The biggest mistake made with workshops is cramming too much in. If we genuinely want people to develop new skills and knowledge which they can apply after the workshop use the KISS principle. Workshop developers often seem to think they must impart as much knowledge as possible in the shortest time frame possible, agendas are packed so full that by morning tea we have forgotten what was discussed first thing that morning.
When planning workshops I like to use Bennetts Hierarchy, it provides a useful framework to refer to when you are developing the agenda. I have simplified and modified Bennetts to make it practical for me.
Outcome – what is the intended outcome of the workshop, what is the big picture we are aiming to achieve? Gaining clarity about your outcome will help you design the right approach. Are you building skills or is your session about creating awareness?
Practice change – what do we want people to do differently as a result of attending our workshop or session. What tangible measurable change do we want them to make.
KASA changes – this is a very important step to consider
a. Knowledge – what knowledge is essential for the outcome and practice change. Lets not overwhelm people with everything we know and try to pump them full of every bit of knowledge on the topic we have collected over a lifetime! The trick is to make it simple to understand and impactful – provide links to extra information for the data hungry person, provide books for people to look at, and keep the information provided simple, easy to understand and apply and useful. What do they really really need to know!
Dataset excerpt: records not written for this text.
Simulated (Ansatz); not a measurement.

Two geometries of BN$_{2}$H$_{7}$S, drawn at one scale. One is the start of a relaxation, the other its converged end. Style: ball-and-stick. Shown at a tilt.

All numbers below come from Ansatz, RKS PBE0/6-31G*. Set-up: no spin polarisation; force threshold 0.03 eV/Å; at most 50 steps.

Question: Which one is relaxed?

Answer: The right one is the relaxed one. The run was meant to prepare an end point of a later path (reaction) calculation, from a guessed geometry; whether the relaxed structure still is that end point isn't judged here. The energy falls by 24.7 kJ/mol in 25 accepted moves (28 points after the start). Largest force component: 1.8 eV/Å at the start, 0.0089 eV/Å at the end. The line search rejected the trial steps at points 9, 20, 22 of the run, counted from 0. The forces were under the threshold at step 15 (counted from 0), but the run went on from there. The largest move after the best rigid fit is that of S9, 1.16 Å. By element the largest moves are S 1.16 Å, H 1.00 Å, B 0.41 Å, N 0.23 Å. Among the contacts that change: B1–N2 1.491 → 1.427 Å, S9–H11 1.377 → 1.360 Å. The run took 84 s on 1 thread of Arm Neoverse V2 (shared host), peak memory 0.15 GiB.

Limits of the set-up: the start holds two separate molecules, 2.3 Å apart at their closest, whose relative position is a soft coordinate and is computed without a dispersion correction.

b. Attitudes – this refers to the feelings/attitudes we are generating in the learning journey. What feelings do we want to create – confidence to make the change and meet the outcome, a positive, open approach to learning, a can do attitude?
c. Skills – the hands on doing. What do we want our participants to be able to do as a result of attending our workshop? How competent do we want them be when they leave to implement their learning’s? Remember knowledge doesn’t always lead to practice change where as skills development can.
d. Aspirations – what motivations do we want to instil in our participants. How do we want them to approach the practice change once they leave the workshop?
Activities – once we have thought through these steps then we can start to think about the best activities to achieve our practice change while keeping the KASA in the front of our minds.
Resources – what resources do we need to complete our workshop activity; this can include our facilitation kit, venue, speakers, funding etc. These are the tangible requirements, which will make the workshop a success.
Now you have determined the knowledge and skills you would like participants to have and the activities to achieve the practice change the next step is to plan the agenda and think about the time frames required.